Then if we look at the number one followed by twelve zeros (1,000,000,000,000), in the short scale, this number is named ‘one trillion’, and in the long scale this number is ‘one billion’

The United States started with the short scale in the 1700s while the long scale was being used in British English up until the 20th century. In the 1970s, the UK formally switched to the short scale and most other English-speaking countries followed suit.

However, the rest of Europe as well as most Spanish-speaking countries and regions still use the long scale to this day.

This is why it is helpful to look at the history of the long and short scales to figure out the naming of the larger Spanish numbers and why English and Spanish can be different.

Here are some examples:

English: Eight billion people live on planet Earth.
Español: En el planeta Tierra viven ocho mil millones de personas.

English: Apple has surpassed 2 trillion in market capitalization.
Español: Apple ha superado los 2 billones de capitalización bursátil.

Note that it is possible to find the short scale in use in some Spanish-speaking regions. But for most regions, you’ll find the long scale is more common.

Spanish ordinal numbers

When you want to list the order of a sequence of objects, you’ll need one of the Spanish ordinal numbers (números ordinales).

These numbers allow you to say phrases like ‘first place’, ‘third floor’, or ‘second door on the right’ in Spanish.

But, note there is a really important difference between English and Spanish ordinal numbers:

  • The ordinal numbers above 10 (10th) in Spanish are not commonly used in spoken Spanish.

Instead, you will either find a cardinal number (11, 12, 13) in Spanish where we would use an ordinal number in English (11th, 12th, 13th), or you’ll find a rewording of a phrase such that a cardinal number is the best option.

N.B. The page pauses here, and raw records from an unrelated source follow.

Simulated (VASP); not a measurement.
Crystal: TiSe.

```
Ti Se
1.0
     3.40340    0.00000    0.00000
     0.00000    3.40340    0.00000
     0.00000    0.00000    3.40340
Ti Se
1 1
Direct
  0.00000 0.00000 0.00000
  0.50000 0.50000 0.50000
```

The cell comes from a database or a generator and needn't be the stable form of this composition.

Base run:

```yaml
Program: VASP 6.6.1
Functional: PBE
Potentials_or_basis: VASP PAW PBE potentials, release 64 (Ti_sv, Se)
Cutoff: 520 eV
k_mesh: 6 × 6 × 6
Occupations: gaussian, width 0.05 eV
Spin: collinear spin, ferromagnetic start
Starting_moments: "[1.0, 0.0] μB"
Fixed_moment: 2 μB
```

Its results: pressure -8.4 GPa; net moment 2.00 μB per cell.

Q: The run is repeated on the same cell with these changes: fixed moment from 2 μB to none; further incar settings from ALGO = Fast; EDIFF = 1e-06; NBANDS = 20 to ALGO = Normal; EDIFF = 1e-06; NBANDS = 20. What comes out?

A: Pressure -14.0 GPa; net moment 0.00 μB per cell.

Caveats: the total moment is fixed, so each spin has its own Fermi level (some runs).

I’ll give some examples below to demonstrate this.

But, first, here is the list of the first ten ordinal numbers in Spanish:

# Número Ordinal
1st Primero, primer, primera
2nd Segundo, segunda
3nd Tercero, tercer, tercera
4th Cuarto, cuarta
5th Quinto, quinta
6th Sexto, sexta
7th Séptimo, séptima
8th Octavo, octava
9th Noveno, novena
10th Décimo, décima

Note that the Spanish ordinal numbers for first (1st) and third (3rd) have three forms like the number one:

  • Primer / tercer (masculine adjective)
  • Primera / tercera (feminine adjective / feminine pronoun)
  • Primero / tercero (masculine pronoun)

Also, note that the remaining ordinal numbers have both a masculine and feminine form.

In addition, you’ll need to keep in mind that when we use these numbers like Spanish adjectives, they have to go before the noun.

Here are some examples:

English: María works on the third floor (3rd).
Español: María trabaja en el tercer piso.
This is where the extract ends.